Even Judges Get it Wrong Sometimes
A few weeks ago, I wrote about a case called Butty v. Butty. This was a decision by Justice Pazaratz in which he considered how the parties’ separation agreement, which was intended to exempt the husband’s farm property from the normal property-equalization regime, should be interpreted after it came to light that the husband owned two separate parcels of land, rather than one as originally thought.
At trial, Justice Pazaratz had declared the separation agreement invalid, and set it aside for what he concluded was the husband’s failure – and the failure of his lawyer – to disclose the existence of the two properties. The husband’s property was then divided in keeping with the usual Family Law Act rules, notwithstanding what the parties’ separation agreement may have intended.
The husband appealed, successfully. The Court of Appeal disagreed with Justice Pazaratz’s assessment of the facts as to the alleged lack of disclosure, and reversed his ruling. For one thing, it found that the judge had been highly critical of the husband’s trial lawyer, Mr. Jaskot, accusing him of suppressing facts and deliberately misleading the court and opposing counsel. The Appeal Court found these accusations unwarranted, writing:
As we have mentioned, the trial judge believed that Mr. Jaskot tried to hide the fact that there were two separate properties. In his reasons for decision, he describes Mr. Jaskot as having purposely suppressed information in an attempt to mislead opposing counsel and the court into believing that the farm property was a single parcel of land.
In light of the foregoing evidence, this characterization of Mr. Jaskot is completely unfounded. Opposing counsel and the court had documents clearly showing that the farm property consisted of two separate properties.
As a result of the reasons for judgment, Mr. Jaskot has suffered unwarranted personal and professional embarrassment.
And rather than lay blame on the husband’s lawyer for hiding the information, the Appeal Court found that the parties actually shared in the mistaken initial belief that the there was only one piece of property at stake. After noting that Justice Pazaratz could have easily remedied the procedural fallout from the parties’ mutual misapprehension at the trial itself, the Appeal Court said:
This court cannot truly repair the damage that Mr. Jaskot has suffered. Having said that, its comments are intended to serve as an unequivocal statement that there was nothing improper in his conduct in this matter. We regret what appears, on this record, to be unwarranted judicial criticism levied against him.

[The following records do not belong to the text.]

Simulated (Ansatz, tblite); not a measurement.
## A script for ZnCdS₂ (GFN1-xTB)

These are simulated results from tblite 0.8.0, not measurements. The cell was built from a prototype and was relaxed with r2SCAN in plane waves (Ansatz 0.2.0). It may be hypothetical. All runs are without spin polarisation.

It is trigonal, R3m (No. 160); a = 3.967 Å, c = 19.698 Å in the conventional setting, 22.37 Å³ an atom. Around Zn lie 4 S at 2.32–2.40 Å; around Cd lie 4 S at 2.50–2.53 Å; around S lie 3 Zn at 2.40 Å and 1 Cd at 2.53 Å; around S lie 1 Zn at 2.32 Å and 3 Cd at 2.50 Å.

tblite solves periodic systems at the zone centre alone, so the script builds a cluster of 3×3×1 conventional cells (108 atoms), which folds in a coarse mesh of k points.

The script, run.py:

Next, the Appeal Court found that the parties’ mutual misapprehension did not detract from a key fact: The wife was aware that the separation agreement was designed to circumvent the normal property-division scheme under the Family Law Act, and that she was giving up all her claims to the entire tract of property, whether consisting of one lot or two. The Appeal Court also observed that the wife had not been under duress when she signed the agreement, and had received independent legal advice (which she did not heed) before doing so.
Based on this and other errors by Justice Pazaratz, the Appeal Court restored the parties’ separation agreement, and proceeded to divide their property in accord with its express terms.